Letter ties together the religious, natural and educational elements of the transcendental legacy.

The Transcendentalist movement began among a class of religiously trained, independent-minded thinkers, who rebelled against the establisehd orthodoxy and sought inspiration within themselves and in nature. Ralph Waldo Emerson was the philosophical foundation of the movement and his address at the Harvard Divinity school helped launch it. Emerson was an alumnus of Harvard, as was Henry David Thoreau later.

The urge to seek inspiration in nature was universal among the men and women who met in Concord.  Thoreau's walks, where he would observe life around him, were a subject of Emerson's great admiration.  "The length of his walk uniformly made the length of his writing," he wrote of Thoreau. "If shut up in the house, he did not write at all." He further noted: "He knew how to sit immovable, a part of the rock he rested on, until the bird, the reptile, the fish, which had retired from him, should come back, and resume its habits, nay, moved by curiosity, should come to him and watch him." 

H.M. Grout was a fellow, nature-minded minister and friend not only of Emerson but his fellow editor of the Dial, Margaret Fuller.  Charles Cutter was a fellow graduate of Harvard and its pioneering librarian, who helped establish a system of cataloguing influential at the Library of Congress. 
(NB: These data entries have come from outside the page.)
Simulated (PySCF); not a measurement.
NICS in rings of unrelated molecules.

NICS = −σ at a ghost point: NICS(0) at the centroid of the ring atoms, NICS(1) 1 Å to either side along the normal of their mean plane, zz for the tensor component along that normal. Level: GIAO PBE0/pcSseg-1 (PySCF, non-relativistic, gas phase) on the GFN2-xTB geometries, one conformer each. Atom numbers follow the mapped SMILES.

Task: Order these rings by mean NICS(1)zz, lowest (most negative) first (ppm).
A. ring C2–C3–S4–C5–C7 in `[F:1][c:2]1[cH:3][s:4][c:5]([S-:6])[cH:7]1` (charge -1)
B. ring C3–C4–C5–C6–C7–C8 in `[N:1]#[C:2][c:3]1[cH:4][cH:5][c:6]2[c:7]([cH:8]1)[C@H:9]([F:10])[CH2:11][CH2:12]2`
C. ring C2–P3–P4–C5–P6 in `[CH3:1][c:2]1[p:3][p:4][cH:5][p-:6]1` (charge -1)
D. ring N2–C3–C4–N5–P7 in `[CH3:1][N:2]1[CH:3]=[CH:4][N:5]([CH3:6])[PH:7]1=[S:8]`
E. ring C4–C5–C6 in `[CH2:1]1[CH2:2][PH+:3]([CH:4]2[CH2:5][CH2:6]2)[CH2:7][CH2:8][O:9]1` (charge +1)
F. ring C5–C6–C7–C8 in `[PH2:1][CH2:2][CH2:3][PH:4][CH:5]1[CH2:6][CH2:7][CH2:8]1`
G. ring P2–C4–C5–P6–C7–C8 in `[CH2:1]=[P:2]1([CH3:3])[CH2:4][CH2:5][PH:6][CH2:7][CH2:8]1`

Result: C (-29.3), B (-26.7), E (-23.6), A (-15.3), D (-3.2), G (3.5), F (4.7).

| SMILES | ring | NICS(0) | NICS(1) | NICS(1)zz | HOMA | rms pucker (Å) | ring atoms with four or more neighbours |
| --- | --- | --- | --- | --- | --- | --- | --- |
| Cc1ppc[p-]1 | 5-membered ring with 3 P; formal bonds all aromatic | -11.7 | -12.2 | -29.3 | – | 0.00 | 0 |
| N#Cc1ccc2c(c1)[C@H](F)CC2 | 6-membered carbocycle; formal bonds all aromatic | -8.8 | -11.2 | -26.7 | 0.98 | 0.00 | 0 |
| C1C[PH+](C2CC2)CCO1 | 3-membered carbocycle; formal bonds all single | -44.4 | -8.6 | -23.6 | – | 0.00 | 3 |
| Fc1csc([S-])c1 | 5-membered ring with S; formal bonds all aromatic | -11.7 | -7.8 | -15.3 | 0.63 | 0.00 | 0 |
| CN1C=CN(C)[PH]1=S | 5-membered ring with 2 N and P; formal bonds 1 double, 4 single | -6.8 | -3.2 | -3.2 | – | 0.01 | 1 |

In this unpublished letter, Emerson writes Cutter at Harvard to send to his friend a book on observing and classifying ants and spiders, a characteristically transcendental enterprise.

Autograph letter signed, Concord, September 5, 1875, to Cutter. "Will Mr. Cutter have the goodness to lend Rev. Mr. Grout, in my name, "Harvest Ants, Trap-Door Spiders," and oblige your obedt servt., R. Waldo Emerson."